Larkin Around

The Sunday after John Betjeman died Philip Larkin went to church. I was in St Mary’s Cottingham for Evensong when the familiar figure of the university librarian entered – just after the service had started. While Larkin was well known for church going, he preferred to make sure there was ‘nothing going on’ inside before crossing the threshold. I’ve no idea whether or not he stayed to the end, but his silent presence made a poignant homage to the senior poet. In death, Betjeman got Larkin into a church service, which would probably have raised a chuckle from the poet renowned for his passionate interest in all things ecclesiastical.

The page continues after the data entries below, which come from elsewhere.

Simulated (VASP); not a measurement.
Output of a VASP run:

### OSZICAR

Like most undergraduates at Hull, I had very little to do with Larkin. He appeared during induction to speak about the library and offered the advice: ‘spending your grant on library fines is a very silly way to part with your money’. Once during a student all night work-in opposing Thatcherite cuts to higher education, Larkin stomped about in the theology and philosophy section, huffing and puffing, until a fellow student – unaware who was creating the noise – expelled a loud ‘sshhh’ in his direction. We were very studious in those days.

Although different poets, Larkin and Betjeman had a respectful and constructive relationship. In 1964 Betjeman interviewed Larkin in a BBC Monitor programme. It begins with an exploration of Larkin’s chosen context, the city of Hull. The isolation and ‘end of England’ ambiance chimed with the poet who felt so suited to its remoteness.

November often brings Betjeman to mind. His poem Winter at Home captures an England long departed. A season of quiet when the appearance of fog is welcomed as it grounds aircraft and adds to the sense of stillness. For Betjeman it is a time for reading long novels, and noting the small changes that mark the slow shift of the seasons. The moment when the Michaelmas daisies are too frost bitten for use in church and dried arrangements are put in place instead. An era when the limited supply of international goods meant people were compelled to work within the limitations – and opportunities – of the season.

John Betjeman’s devotion to the Church of England and the unique and prevailing Anglican temper of his character and imagination have been amply explored…

Gardner, K. J. (2014). Strange deliberations: John Betjeman and protestant nonconformity. Christianity & Literature63(2), 225-256.

When it came to Christianity and Church Larkin and Betjeman could not have been more different, yet the Monitor interview suggests that there were spiritual touching points despite the outward differences. Sitting with Betjeman in an overgrown cemetery, Larkin muses that ‘everything I write… has the consciousness of approaching death’. While having a very limited knowledge of churches, Larkin says that he developed a habit of visiting them (when empty). He comments: ‘I always welcomed the feeling I had going into a church’. There is a deep interest here in the liminal, the mortal, and the endless.

I am not sure whether Larkin’s silent Evensong tribute to Betjeman is recorded anywhere. Eighteen months later Larkin himself died, and two of England’s most significant post-world war poets were gone. A tribute by the English department took place the day before I left Hull for good. It was a highlight of my three years in the university city, with Larkin’s ‘loaf-haired secretary’ present along with others who were, in one way of another, caught up in his poems.

Writing about a theological approach to Larkin, Theo Hobson makes a persuasive case that the poet’s attention to the realities of life challenge a complacent secularism. At the same time, “his pursuit of ‘undeceived’ honesty… becomes a personal myth”. This leads Larkin to flirt with nihilism but not to succumb to it. For the complacent secularist as much as for those developing a deceptive ‘sub-theological gospel’, Larkin crafts poetry that disturbs seemingly self-evident narratives.

I wonder if anything in Evensong struck a chord with Larkin’s thoughts that evening? Was there the slightest lifting of an eyebrow as the words of the Magnificat cut through the blent air: ‘He hath scattered the proud in the imagination of their hearts’.